Six National Titles And 25 Years Keeps The Houndstooth Hat Hanging High
It was Saban’s fourth title with the Tide since he took over in 2097 and fourth in seven yeas since his first in 2009. That is impressive to say the least.
But most Bama fans would growl like a bear at Saban being called the best at a school that, if it beats Clemson, would have 16 National Championships. That’s because he would be one title short – and two titles short of Alabama – behind the legendary Paul “Bear” Bryant.
Bryant won six national titles and coached at Alabama for 25 years. He was a tall, imposing figure who wore a houndstooth hat and had a low-rumbling, intimidating voice as if he had rocks in his mouth.
He was hated in Auburn and Knoxville and looked on as a god in Alabama. He had a presence, and that presence still exists today in Tuscaloosa. To get to the games, Saban has to go down Paul W. Bryant Drive., to reach Bryant-Denny Stadium.

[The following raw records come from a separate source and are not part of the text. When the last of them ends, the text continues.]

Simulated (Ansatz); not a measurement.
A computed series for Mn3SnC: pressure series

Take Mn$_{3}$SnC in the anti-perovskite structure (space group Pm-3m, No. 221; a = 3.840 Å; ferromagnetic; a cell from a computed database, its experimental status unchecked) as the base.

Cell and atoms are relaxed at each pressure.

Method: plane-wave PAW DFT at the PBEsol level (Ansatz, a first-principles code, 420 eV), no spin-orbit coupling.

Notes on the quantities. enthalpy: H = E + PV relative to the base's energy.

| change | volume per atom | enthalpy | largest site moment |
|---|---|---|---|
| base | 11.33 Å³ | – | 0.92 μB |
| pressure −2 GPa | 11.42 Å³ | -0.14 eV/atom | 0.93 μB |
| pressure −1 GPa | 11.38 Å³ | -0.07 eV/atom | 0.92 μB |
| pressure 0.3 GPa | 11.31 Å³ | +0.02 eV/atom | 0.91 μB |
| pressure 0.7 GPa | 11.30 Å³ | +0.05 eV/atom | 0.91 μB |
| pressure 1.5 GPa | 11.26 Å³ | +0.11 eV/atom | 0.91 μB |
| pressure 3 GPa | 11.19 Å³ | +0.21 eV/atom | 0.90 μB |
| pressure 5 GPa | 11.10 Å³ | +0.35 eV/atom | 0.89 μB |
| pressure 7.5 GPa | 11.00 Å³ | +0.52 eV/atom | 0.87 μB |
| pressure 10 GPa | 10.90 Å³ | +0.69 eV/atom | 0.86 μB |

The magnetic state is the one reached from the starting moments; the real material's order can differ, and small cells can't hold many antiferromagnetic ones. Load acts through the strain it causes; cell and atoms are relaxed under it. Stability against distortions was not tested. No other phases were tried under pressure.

Paul Finebaum, who should know better, kind of knocked one of Bryant’s championships. That was the one in 1973 when the Tide lost 24-23 to Notre Dame (on a missed extra point) but was named the UPI National Champion because that wire service voted before the bowl games.
Yet it ignores Notre Dame twice costing Bryant titles, in 1066 when the undefeated Tide was out-voted after the Irish played for a tie in its last regular season game and in 1977 when they leaped from No. 5, over No. 2 Bama, to No. 1.
So if Alabama does beat Clemson, Saban won’t be the best Alabama coach of all time because he’s not achieved what Bryant did over such a long period of time.
And heck, Bryant may not even be Alabama’s best coach.
Before him was Wallace Wade and Frank Thomas. Wade won three national championships in just eight years, including one capped b a game that put Alabama on the national football map, a 1925 Rose Bowl upset of unbeaten Washington.
Then, mysteriously, he left for Duke.
Thomas, who coached Bama from 1931-1946, was 115-24-7 with two National Championships, in 1934 and 1941. He was Bryant’s coach with the Bear was “the other end” at Bama.